Any fool can write code that a computer can understand. Good programmers write code that humans can understand. - Martin Flower

Many UIs are lousy. I'm not referring to the fact that the User Experience is bad or that the website doesn't look great, I'm referring to the fact that they crash, lock up, mislead the user and are a nightmare for the programmers maintaining them.

I strongly believe that this happens because many developers are using an imperative, event-driven programming approach which results in code riddled with huge number of convoluted conditional logic. If one could somehow reduce the number of conditional behaviours, the code can get easier to grasp, test and maintain.

Techniques based on declarative example can help achieving this.

What are the problems with imperative, event-driven programming?

In event-driven programming you have an UI component that generates an event, for example input onchange, which triggers an action that is directly attached to the component. The component implementation decides how to react to that action, making the action tightly coupled to the event. Basically, such a component is waiting for the occurrence of some external or internal event, such as button pressed or data arrived, and they react by performing the appropriate computation.

The problem is rooted in the difficulty of describing this behaviour in ways that are clear, easy to understand, enhance and test.

What is the problem with this approach?

First, such a system neglects the context or current state in which the event takes places and because of this it generate a huge number of convoluted conditional logic, making it hard to handle all the states our application can be in.

Second, the actions actually executed are determined by events which largely are in an unpredictable timing and order making the path through the code to differ each and every time.

What is declarative programming?

I think the easier way of describing the difference between declarative programming and imperative programming is through a real life analogy.

Suppose you have to go to the headquarters of a company for an interview. Let's describe how you are going to reach their office through each of these techniques.

The imperative approach of going to the interview is: Exist your house, turn right, at the forth traffic light make left and then straight ahead until you reach the metro station. Take metro number 1 and get down at the station A, exit the metro station through exit 2a. The office is right across the street.
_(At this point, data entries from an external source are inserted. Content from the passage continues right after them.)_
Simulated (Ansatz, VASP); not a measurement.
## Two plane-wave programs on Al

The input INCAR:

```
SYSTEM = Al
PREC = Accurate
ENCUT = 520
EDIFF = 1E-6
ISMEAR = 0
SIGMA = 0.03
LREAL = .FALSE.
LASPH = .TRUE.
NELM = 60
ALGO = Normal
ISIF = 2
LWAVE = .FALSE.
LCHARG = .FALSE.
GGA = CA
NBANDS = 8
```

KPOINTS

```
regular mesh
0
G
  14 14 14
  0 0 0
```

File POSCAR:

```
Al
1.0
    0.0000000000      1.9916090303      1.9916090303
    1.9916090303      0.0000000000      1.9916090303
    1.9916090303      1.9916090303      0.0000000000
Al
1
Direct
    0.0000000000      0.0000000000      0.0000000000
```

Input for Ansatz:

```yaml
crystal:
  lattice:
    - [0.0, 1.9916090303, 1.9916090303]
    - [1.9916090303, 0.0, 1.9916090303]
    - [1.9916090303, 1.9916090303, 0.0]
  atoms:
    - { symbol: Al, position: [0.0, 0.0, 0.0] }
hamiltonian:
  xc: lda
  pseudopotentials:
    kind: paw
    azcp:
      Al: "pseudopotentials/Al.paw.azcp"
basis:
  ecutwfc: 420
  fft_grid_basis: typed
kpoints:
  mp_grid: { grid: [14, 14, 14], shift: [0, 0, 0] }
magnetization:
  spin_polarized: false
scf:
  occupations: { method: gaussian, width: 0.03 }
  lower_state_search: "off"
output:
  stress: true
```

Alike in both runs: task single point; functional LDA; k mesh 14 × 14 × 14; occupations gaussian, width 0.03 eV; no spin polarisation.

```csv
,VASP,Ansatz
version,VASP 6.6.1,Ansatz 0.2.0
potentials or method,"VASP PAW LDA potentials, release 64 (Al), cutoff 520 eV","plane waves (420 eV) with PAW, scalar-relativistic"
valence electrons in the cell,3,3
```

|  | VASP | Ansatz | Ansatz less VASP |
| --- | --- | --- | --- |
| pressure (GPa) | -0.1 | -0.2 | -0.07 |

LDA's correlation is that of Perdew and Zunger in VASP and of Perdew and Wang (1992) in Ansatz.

The declarative approach is: The address of the office is 23rd Huston Avenue, Boston, MA.

The key difference here is that with declarative programming the steps are abstracted away from you. In order to reach your destination you must have a GPS or another method that knows how to get you to the address you provide.

To sum up, the difference between the two programming paradigms is that with declarative programming you describe the desired result without explicitly listing all the steps that must be performed while in imperative programming you must describe exactly each step that will be executed.

How can declarative programming simplify your UI?

There are several declarative programming paradigms and libraries you can use but the most used nowadays are react, reactive programming (rxjs) and finite state machines with state-charts (xstate).

React

React is probably the most known declarative library out there. In a React application you are simply stating that the view should look in a certain way given a certain state, there are few things that can go wrong with this approach.

Moreover, React allows us to do declarative programming without the drawbacks that are usually associated with this paradigm: performance. In React, the DOM manipulation is abstracted away from us through the Virtual DOM which handles the performance issue of making changes to the DOM often.

Reactive Programming Using A Library Like RxJs

I am a huge fan of reactive programming which is a declarative style of programming. It makes it very easy to express static or dynamic data streams and moreover it is easy to express an inferred dependency within the associate execution model that facilitates automatic propagation of the changed data.

I first learned about reactive programming and rxjs when I started with the new version of angular a few years ago. I must admit, at the beginning it was a little bit difficult to understand how everything is tight together (because I was used programming in an imperative way) but as time passed by and I got more experience and knowledgeable I started to really see the benefits.

I mean, how awesome it is to create streams of data from different sources like search input, server data, routing data, etc and then combine these streams in other streams that you finally use to create the state of the UI at any given moment? I tell you, it's amazing!!! And makes your code really, really simple to reason about.

Finite State Machines Using A Library Like XState

State machines are one of the most effective methods for developing robust UI. Our apps have lots of states that they can be in. We usually handle states like, loading, success and maybe failure. What about other states our app can be in? Imagine the number of combinations you can have if you have five booleans in your state, around 120. Crazy, right? There is more to this, our app should not even be in many of those 120 possible states.

All these state problems can be tackled by using a state machine. A state machine encourages you to plan your states, to declare all your possible states and all possible transitions removing the impossible states and reducing the number of total states.

Takeaways

Declarative programming makes it more easy to reason about a piece of code because of the following:

  • It is less code you have to worry about. Therefore, fewer things can go wrong.
  • You specify what should happen not how it should happen.
  • Easier to test programmatically.
  • It forces you to make a little bit of planning before you jump straight into coding.